3

So I've written this, which is horrific:

def parse_results(string):
    space = r"([\s\t]{0,5})"
    building_type = r"(([Uu]nit|[Ss]tudio|[Ff]lat)?)"
    street_type = (r"((\d+)(\&|\-)*(\d*)(\w*)(\w*)(\s*)(\w*)(\s*)(\w*)(\s*)"
                   r"([Ee]nd|[Gg]reen|[Cc]auseway|[Cc]heapside|[Cc]rescent|"
                   r"[Ss]treet|[Ll]ane|[Ww]alk|[Rr]oad|[Aa]venue|[Dd]rive|"
                   r"[Pp]ark|[Ww]ay|[Pp]lace|[Pp]arade|[Ii]ndustrial"
                   r"[Ee]state|[Tt]rading [Ee]state|[Hh]ouse|[Gg]reen))")
    line_1 = r"(\w*)"
    line_2 = r"(\w*)"
    line_3 = r"(\w*)"
    line_4 = r"(\w*)"
    line_5 = r"(\w*)"
    postcode = r"(([A-Z0-9][A-Z0-9][A-Z0-9]?[A-Z0-9]? {1,2}[0-9][A-Z]{2}))"
    pattern = re.compile(rf"({building_type}{space}{street_type}{space}"
                         rf"{line_1}{space}{line_2}{space}{line_3}{space}"
                         rf"{line_4}{space}{line_5}{space}{postcode})")
    try:
        matches = pattern.finditer(string)
        for match in matches:
            address = re.sub(r"\s+", r" ", match.group(1))
        return address
    except Exception as e:
        return (f"Error looking for address, exception {e}")

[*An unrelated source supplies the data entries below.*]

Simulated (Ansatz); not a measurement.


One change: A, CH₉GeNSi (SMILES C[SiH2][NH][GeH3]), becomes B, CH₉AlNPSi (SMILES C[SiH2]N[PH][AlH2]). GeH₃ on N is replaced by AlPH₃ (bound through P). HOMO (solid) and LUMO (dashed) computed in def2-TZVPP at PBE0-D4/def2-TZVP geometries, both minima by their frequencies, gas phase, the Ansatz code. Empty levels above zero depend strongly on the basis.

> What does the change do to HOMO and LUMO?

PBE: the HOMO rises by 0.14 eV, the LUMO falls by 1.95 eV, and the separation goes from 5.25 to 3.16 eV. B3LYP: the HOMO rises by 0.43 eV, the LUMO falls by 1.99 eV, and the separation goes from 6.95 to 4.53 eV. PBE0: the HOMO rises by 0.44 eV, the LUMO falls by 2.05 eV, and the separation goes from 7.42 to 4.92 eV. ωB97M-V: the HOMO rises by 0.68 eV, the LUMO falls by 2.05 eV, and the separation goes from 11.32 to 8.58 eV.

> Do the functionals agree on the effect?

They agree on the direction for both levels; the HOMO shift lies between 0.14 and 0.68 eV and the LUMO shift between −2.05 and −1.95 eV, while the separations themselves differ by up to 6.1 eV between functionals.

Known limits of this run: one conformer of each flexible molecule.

Its purpose is to look for UK addresses in a large text corpus I am using for machine learning training. It is unusably slow however because of the backtracking .

After research, the solution appears to be to use atomic groupings, similar to how it is done in Ruby.

The Python RE module doesn't support this out of the box, however there are workarounds such as this:

Do Python regular expressions have an equivalent to Ruby's atomic grouping?

And apparently there is a Python Regex module that does support atomix groupings out of the box, but almost no one seems to be talking about it in tutorials.

Two questions:

  1. Which is the best approach? RE module work around or the Regex module?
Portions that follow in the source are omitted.